A New York federal judge has denied Viacom’s motion to dismiss an antitrust lawsuit brought by Cablevision that alleges that the owner of “must-have [core] networks” like Nickelodeon, Comedy Central and MTV had threatened to impose a “10-figure penalty” if Cablevision didn’t license smaller suite networks like Palladia, MTV Hits and VH1 Classic.
Viacom disputed that it had illegal made a tying arrangement by bundling its networks, and argued that the plaintiff had failed to demonstrate marketplace foreclosure and hadn’t identified the relevant product markets for a viable antitrust claim.
But in an opinion on Friday, U.S. district judge Laura Taylor Swain says that Cablevision has “pleaded facts sufficient to support plausibly an inference of anticompetitive effects. For example, Cablevision alleges that if it were not forced to carry the Suite Networks, it ‘would carry other networks on the numerous channel slots that Viacom’s Suite Networks currently occupy.’ Cablevision also alleges that Cablevision would buy other ‘general programming networks’ from Viacom’s competitors absent the tying arrangement. Viacom’s motion is therefore denied to the extent it seeks dismissal of Cablevision’s per se tying claim for failure to allege anticompetitive effects.”
The lawsuit was filed in February, 2013, just three months after the programmer and distributor reached its last carriage deal. The timing of the lawsuit, so soon after the dealmaking, raised Viacom’s ire, as the defendant told the judge that what Cablevision really wanted to do was to “reform the contract to its liking so as to keep only the rates and terms it would like to have.”

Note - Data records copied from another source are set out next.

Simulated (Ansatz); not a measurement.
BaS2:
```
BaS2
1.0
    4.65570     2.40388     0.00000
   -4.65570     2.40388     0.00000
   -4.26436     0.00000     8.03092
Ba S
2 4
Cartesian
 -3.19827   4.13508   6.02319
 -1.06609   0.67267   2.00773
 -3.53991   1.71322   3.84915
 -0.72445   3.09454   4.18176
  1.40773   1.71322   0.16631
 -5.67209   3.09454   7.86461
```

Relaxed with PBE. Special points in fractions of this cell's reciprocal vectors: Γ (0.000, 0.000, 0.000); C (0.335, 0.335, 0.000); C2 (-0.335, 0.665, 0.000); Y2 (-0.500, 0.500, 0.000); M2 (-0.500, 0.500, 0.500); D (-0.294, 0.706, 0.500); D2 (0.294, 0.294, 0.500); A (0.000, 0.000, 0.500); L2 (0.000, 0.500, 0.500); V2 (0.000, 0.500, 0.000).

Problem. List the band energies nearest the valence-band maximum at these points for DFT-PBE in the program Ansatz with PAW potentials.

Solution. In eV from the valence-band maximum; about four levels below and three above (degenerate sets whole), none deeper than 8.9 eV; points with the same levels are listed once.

The litigation has also been used as an exhibit in the seemingly perpetual push by some consumer advocates and lawmakers for an a la carte pricing system in the TV world.
Cablevision’s procedural victory was hardly a given, considering that past courts have said that a tying arrangement in and of itself isn’t an antitrust violation. Viacom has also said publicly that that the “10-figure penalty” that Viacom has cited is simply the difference between the standard rates and the significant “discount” Cablevision negotiated.
Although Cablevision was able to fend off a motion to dismiss, the judge declined to address the cable operator’s demand to void its deal licensing Viacom’s networks at such an early stage in the litigation.
The case now moves on. No trial date has yet been set. Summary judgment motions would likely come first.
In reaction to the ruling, Cablevision issued the following statement: “We are gratified the Court has ruled that Cablevision has stated a valid antitrust claim against Viacom for illegal channel tying. We continue to believe that Viacom’s tying of its popular networks to carriage of its lesser-watched ancillary networks is illegal, anti-consumer, and wrong. We look forward to further pressing our case at the next stage of the proceeding.”
Viacom responds: “Viacom’s programming licensing arrangements are flexible, competitive and the result of good-faith negotiations with distributors. Cablevision’s action in this case is simply part of an ongoing effort to renege on a long-term business agreement, using arguments directly contrary to positions it has taken in other cases and to its own business practices. Although we are disappointed that the court did not dismiss these claims at the outset, we are confident that Cablevision will fail to prove the facts required to prevail in their case.”